The Marches
2021-2025

Made in collaboration with horologist Greg Arp, The Marches deconstructs the infinite depths within Arp Clock and Wood Shop to better understand how humans attempt to construct and control the most artificial of our inventions. 

There's an old saying: “one never knows the time inside a clock shop.” Within this paradox, a dialectic emerges: Greg’s practice of repairing clocks restores duration, while my photographic practice suspends it. Time in this context is elusive, experiential, and relative.

Understanding the clock shop as a labyrinth-like archive of time, I see the diversity of forms and fragments within the space as a taxonomy of everything: schematics, drawings, newspaper clippings, family photos, broken clocks, books, tools, dust, flies, spiders, and other ephemera. Working with the archive, I utilize recovered detritus as source material for various photographic processes. Cyanotypes, gum bichromates, photograms, archival images, and found objects collide in serial, abstract constellations designed to emphasize the accumulation and entanglement of all matter within the space. Through this process of organizing and collecting, new relational configurations emerge—things recur but on another level; nothing is first, everything is new.

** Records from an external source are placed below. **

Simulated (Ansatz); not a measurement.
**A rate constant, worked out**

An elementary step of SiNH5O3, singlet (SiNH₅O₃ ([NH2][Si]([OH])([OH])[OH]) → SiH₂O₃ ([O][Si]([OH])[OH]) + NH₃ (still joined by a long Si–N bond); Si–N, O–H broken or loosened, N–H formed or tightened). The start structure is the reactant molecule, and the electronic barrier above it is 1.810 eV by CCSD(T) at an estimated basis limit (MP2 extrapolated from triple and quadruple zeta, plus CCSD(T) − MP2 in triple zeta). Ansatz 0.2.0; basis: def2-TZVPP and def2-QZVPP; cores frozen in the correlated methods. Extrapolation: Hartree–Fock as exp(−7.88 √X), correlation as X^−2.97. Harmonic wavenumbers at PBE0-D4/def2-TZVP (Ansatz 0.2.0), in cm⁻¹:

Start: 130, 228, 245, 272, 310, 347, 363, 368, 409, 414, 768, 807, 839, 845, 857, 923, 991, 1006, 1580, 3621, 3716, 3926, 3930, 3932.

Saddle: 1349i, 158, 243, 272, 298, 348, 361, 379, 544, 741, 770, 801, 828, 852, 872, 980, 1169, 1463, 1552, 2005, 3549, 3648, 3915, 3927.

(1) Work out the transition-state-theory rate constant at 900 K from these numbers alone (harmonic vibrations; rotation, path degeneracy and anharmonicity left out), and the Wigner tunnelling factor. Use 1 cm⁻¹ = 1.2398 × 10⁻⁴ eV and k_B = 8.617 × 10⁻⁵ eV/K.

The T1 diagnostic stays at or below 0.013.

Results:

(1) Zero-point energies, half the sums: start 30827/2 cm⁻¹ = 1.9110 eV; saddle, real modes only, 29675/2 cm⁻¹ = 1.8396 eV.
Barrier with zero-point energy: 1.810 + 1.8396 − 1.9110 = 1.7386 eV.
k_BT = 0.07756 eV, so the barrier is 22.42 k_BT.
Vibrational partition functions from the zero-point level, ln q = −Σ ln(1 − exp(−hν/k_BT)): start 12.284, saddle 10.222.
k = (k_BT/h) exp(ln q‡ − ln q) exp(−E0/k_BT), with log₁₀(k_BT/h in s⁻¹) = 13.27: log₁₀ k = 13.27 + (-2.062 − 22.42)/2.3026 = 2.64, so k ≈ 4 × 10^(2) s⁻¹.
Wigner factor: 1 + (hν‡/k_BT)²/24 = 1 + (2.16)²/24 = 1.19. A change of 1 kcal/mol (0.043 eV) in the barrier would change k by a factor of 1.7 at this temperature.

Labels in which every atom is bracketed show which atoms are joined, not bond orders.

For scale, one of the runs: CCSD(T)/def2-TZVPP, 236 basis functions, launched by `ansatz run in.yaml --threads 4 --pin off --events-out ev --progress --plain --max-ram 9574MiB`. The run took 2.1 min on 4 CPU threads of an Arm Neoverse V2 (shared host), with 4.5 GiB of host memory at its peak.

But after 18 months of collaboration, the tension between our practices changed when Greg died. Left to grapple with his absence, 
I photographed 4,024 objects found in the shop as a way to preserve his memory as the clock shop rapidly dissolved. By photographing objects on a neutral background, each object is liberated from the everyday function of the clock shop and placed in shifting relations to each other, forming a comprehensive list-form inventory.

My eclectic process strives to mirror the polymathic nature of Greg’s, where different hats are worn and the refutation of obsolescence resists the authority of time. By mirroring and complicating the diverse methods of clockmaking and repair, I’ve come to recognize the clock shop as a photographic labyrinth of time, memory, and absence.